Pop open a command prompt, go to the folder that you put this new version of avrdude in, and then run the following command;
avrdude -c buspirate -P COM8 -p t85 -v
You should see a whole bunch of useful info, and most importantly you should see a list of the fuse settings. If so, fantastic, it works!
Step 2a - Building your own AVRDUDE
This is an advanced step. You don’t need to do this if you want to use my pre-compiled AVRDUDE in Step 2. But if you want to build your own, follow these instructions to make it easy(ish).

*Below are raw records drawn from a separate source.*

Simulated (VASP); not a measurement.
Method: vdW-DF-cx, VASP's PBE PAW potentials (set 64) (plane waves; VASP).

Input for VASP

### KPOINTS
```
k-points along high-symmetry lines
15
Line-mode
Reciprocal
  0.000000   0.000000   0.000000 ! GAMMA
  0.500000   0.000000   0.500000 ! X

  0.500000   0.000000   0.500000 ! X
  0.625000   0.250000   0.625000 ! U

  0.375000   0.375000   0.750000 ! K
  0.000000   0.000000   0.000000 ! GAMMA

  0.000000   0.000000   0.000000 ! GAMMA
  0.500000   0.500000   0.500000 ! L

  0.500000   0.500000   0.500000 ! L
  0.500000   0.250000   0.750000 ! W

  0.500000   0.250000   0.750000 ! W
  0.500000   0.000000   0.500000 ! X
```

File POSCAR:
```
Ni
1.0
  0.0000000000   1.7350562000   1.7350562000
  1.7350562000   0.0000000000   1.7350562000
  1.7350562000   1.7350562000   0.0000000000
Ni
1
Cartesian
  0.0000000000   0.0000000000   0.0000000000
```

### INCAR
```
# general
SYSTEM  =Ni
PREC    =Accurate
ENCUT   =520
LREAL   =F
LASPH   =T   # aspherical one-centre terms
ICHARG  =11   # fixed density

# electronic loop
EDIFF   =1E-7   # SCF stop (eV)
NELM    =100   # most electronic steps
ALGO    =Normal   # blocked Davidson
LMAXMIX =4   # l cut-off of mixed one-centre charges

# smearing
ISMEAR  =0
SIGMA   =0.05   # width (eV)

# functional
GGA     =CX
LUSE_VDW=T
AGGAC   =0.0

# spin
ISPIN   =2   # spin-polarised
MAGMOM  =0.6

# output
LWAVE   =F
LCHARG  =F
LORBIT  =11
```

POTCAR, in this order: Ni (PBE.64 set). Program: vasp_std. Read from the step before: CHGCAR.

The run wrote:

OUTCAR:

- Download and install MINGW and MSYS.
- Use TortoiseSVN to fetch the latest AVRDUDE into C:\MinGW\msys\1.0\home\avrdude
- Download the latest libusb-win32 from http://sourceforge.net/projects/libusb-win32/files/libusb-win32-releases/22.214.171.124/libusb-win32-bin-126.96.36.199.zip/download
- From include\usb.h in that package, copy that to C:\MinGW\include and rename as usb.h
- From lib\gcc\libusb.a, copy that to C:\MinGW\lib
- From bin\x86\libusb0_x86.dll, copy that to C:\MinGW\bin, and rename as libusb0.dll
- Drop a copy of libusb0.dll into your avrdude repository.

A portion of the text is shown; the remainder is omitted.